Thinking and Talent Sourcing

14th January 2014

In another of our ‘insights’ posts we publish this article by Marshall ACM associate Jude-Martin Etuka on the subject of talent, how our thinking has shaped talent sourcing over the years and how a new way of thinking could help to shape the 21st century workplace. This post originally appeared on Jude’s blog diversity is…

“Companies are about to be engaged in a war for senior… talent that will remain a defining characteristic of their competitive landscape for decades to come. Yet most are ill prepared, and even the best are vulnerable” – McKinsey, 1997

Ever since the phrase “the war for talent” was first coined by McKinsey in the late 90’s, talent sourcers, recruitment consultants and all those involved in the talent acquisition process have been self-challenged to think more creatively on how to attract talent from what has become known as a limited talent pool.

The 3 key reasons for this ‘war’, according to a 2011 report by the Aberdeen Group are; increasing competition in the market place for top talent, a shortage of required skills available in the labour pool, and pressure in meeting organisations growth objectives. But are these really the key reasons for this ‘war’ or are there other underlying, and often unexamined causes?

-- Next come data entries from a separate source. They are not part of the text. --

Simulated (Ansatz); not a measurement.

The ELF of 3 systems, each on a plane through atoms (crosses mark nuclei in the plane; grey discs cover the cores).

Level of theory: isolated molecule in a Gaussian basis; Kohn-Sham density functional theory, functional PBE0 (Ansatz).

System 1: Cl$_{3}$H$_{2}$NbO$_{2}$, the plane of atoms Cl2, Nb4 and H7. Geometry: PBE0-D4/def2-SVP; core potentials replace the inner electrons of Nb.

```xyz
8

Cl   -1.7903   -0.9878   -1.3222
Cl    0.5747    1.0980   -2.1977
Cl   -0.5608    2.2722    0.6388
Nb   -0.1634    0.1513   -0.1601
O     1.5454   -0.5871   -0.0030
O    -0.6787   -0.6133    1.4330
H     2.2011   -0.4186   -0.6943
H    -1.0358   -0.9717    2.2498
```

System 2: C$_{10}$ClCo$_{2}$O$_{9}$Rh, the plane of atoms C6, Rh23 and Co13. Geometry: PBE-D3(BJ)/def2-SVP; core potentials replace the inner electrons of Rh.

Consider this analogy to help explain the point: If you place a pencil into a glass of water, what happens? The pencil ‘appears’ bent, does it not? Indeed, our thinking will initially tell us that it is in fact bent, just like a mirage in the desert will have us believe that there is water in the near distance. However, upon further examination, and as scientific thinking later tells us, it is not the pencil that bends, but the refraction of light, as it hits the pencil at an angle that causes it to appear bent.

The way we think about talent (what it looks like, where we expect to source it from, how it should typically present itself or behave, etc), tells us that there is a war, that there is a very limited talent pool to tap from. However, upon further detailed examination of our ‘rational’ presuppositions, of our expected ‘criteria’, we may realise that it is not so much that there is a shortage of talent, but a shortage in our understanding of what talent is.

The ‘war’, as McKinsey terms it, is not only about ensuring talent management is a burning board level priority, but in addition, I suggest, is even more so, about the war in our minds…in our heads! How are we to really understand 21st century talent?

A new understanding of talent

Globalisation, new technologies, amalgamating geographies, the migration and socio-cultural integration of peoples; these are the forces that underpin an initial new understanding of what talent is. Throw in the typical generational characteristics, behaviours and workplace demands of Gen ‘X’, ‘Y’ and even the looming Gen ‘Z’, compound that with the reality of a globally ageing workforce – and one begins to gradually understand the 21st century picture of talent: It is increasingly difficult to ‘define’ and comes in a range of shapes and sizes…

But the complexity of the talent picture is further compounded by the fact that traditional sourcing systems – recruitment processes, competency frameworks, assessment & ‘cultural fit’ criteria, talent acquisition technologies – used for identifying and developing talent, themselves need to be cleaned out to make them more adaptable to the 21st century talent-task.

Importantly, however, and indeed above all else, are the brains behind these systems: how they think, and how their thinking is applied in action to sourcing, such that ‘non-typical’ talent are given a fair go, so that the lessons learnt from the latter half of the 20th century, do not repeat themselves in the 21st, ensuring that ‘the war’ is well and truly defeated.

These ‘systems’ – and the unconscious biases that presuppose them – have lead, for example, to the fact that approx 70% of CEO’s, globally, are 6 ft tall and above! But there is no logical connection between height and leadership ‘qualities’ – is there? Our ‘systems’ appear to think there is. Indeed, the reality of unconscious bias has been effective in successfully carving out huge sections of the global workforce (women, people from a wide range of ‘minority’ groups, etc) where talent available for sourcing are often wilfully overlooked, with ‘rational’ arguments by way of rigid selection criteria and candidate briefs used to justify them.

A war in our minds?

What are we looking for, I ask The ‘bent’ picture of talent in our minds? The ‘mirage’ that we think we know and are ‘comfortable’ with? Is ignorance really bliss? Or does it lead to ‘war’, a war in our minds Have we learnt from the lessons of the latter half of the 20th century?

How do we respond to this ‘complexity’ that 21st century talent presents then? An Old Testament Biblical quotation may have the answer: “You cannot put new wine into old wineskins, it will rupture”. Expecting new results by performing the same old actions, no matter how technologically and logically sugar-coated they might appear, will never produce the desired long-term outcomes.

What needs to change, I propose, is our thinking. To implement this change in action, recruitment and search consultants, talent acquisition and sourcing specialists, as well as key organisational stakeholders – all, collectively, need to demonstrate an individual readiness to think differently in the talent sourcing process. The solution to ‘the war’ is more so within, than without.

It is a thinking challenge. A challenge which, at its core, requires embracing diverse perspectives as a lasting solution. It’s the only way to win the war of minds – without which we will continue to remain in the McKinsean armchair, hypnotised, and thoroughly bought into the idea that the ‘war’ is real…like the bent pencil – in our minds.